Charlie the Tuna’s Death Spurs President Obama to Seek Change in Fishing Laws

Charlie the Tuna, martyr and symbolAs America grieves over the untimely death of Charlie the Tuna, President Obama is seeking to use the tragedy to implement sweeping changes in fishing laws throughout the United States.

Charlie, long-time mascot for Starkist Tuna had reported to work as normal on Wednesday morning when fellow workers heard an internal ear with three semicircular canals and otoliths piercing scream.

“We saw Charlie wiggling around with a hook in his mouth.  He was screaming ‘Help me.  I don’t want to die just yet.  There is so much of the sea I haven’t defecated in yet'” said a grieving coworker.

Charlie’s funeral was well attended.  The incredible Mr. Limpet, Chuck, the shark from Jaws, Orca and Flipper represented the mourning fish community while President Obama, Vice President Biden and Paris Hilton represented the environmentally conscious human community.

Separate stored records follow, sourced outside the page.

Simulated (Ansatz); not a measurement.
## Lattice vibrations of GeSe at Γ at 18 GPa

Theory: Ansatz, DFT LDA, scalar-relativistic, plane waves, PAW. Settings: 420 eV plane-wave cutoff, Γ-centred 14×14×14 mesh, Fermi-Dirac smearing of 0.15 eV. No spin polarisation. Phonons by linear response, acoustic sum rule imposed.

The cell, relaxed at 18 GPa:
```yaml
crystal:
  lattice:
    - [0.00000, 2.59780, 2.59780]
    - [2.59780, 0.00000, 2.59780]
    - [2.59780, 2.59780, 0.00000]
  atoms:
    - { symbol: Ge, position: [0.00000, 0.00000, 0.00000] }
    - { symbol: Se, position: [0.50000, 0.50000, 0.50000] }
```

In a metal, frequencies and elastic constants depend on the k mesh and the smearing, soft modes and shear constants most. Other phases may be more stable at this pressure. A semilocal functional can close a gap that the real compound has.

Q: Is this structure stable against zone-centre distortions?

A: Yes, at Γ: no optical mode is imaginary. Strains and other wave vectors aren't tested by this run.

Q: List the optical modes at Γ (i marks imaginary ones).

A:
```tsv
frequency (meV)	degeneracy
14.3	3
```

“Charlie’s death, while tragic is a wake up call” declared President Obama.  “No longer must we allow recreational fishermen to use our waterways for their own selfish needs. Charlie’s death proves that fishermen care nothing for the environment or the dictates of the United Nations.”

President Obama warmed to his task as the eulogy progressed, ripping off his jacket and rolling up his sleeves.

“We Democrats pride ourselves on our record of pro-tuna activism.  My opponents, the Republicans, slaves to the fisherman lobby, think it is okay for humans to place sharp hooks with worms on them into the water to trick our fish brothers!  My opponents, the Republicans, have a long history of racism directed towards the tuna community.  I bet some of them are eating tuna as I speak.”

“The bastards!” screamed the Incredible Mr. Limpet who removed his glasses and broke down crying.

“That’s why I am proposing that America adopt the recommendations of the United Nations Interagency Ocean Policy Task Force.  If we do this, further tragedies like what happened to Charlie might be prevented.”

Vice President Biden spoke next.

“I remember when FDR stepped on the moon.  He said ‘That’s one small step for man.  One giant leap for fish rights.’ “

Paris Hilton was the last speaker and regaled the mourners with stories of meeting Charlie at Hollywood parties.

“He was a gentle fish.  He always had a smile on his face.  All he cared about was going back to the sea and fertilizing his wife.  And defecating.”

The mourners then proceeded to board a boat where Charlie’s casket, a small round aluminum can was lowered into the sea.

Republicans quickly responded to the President, calling Charlie a “deeply disturbed tuna with a death wish.  He wanted to be caught and eaten.”

The Pillsbury Doughboy, President of the Cartoon Characters of America has asked for members to enact a work stoppage until President Obama’s recommendations are passed by Congress.

“With  Tony the Tiger and Mr. Clean leading the picket line, we can bring America to its knees.

Starkist Tuna, while expressing its deep condolences to Charlie’s family has already hired a new mascot and introduced him at a press conference today.

“I’m looking forward to my new role with Starkist.  Hey, work is work” said Gary Coleman


2 Responses

  1. innominatus says:

    Heh. Biden is so stupid that it makes it difficult for us smartasses to come up with something crazier than his own words.

  2. Manhattan Infidel says:

    This is true. Biden makes our job more difficult, or easier depending on the point of view.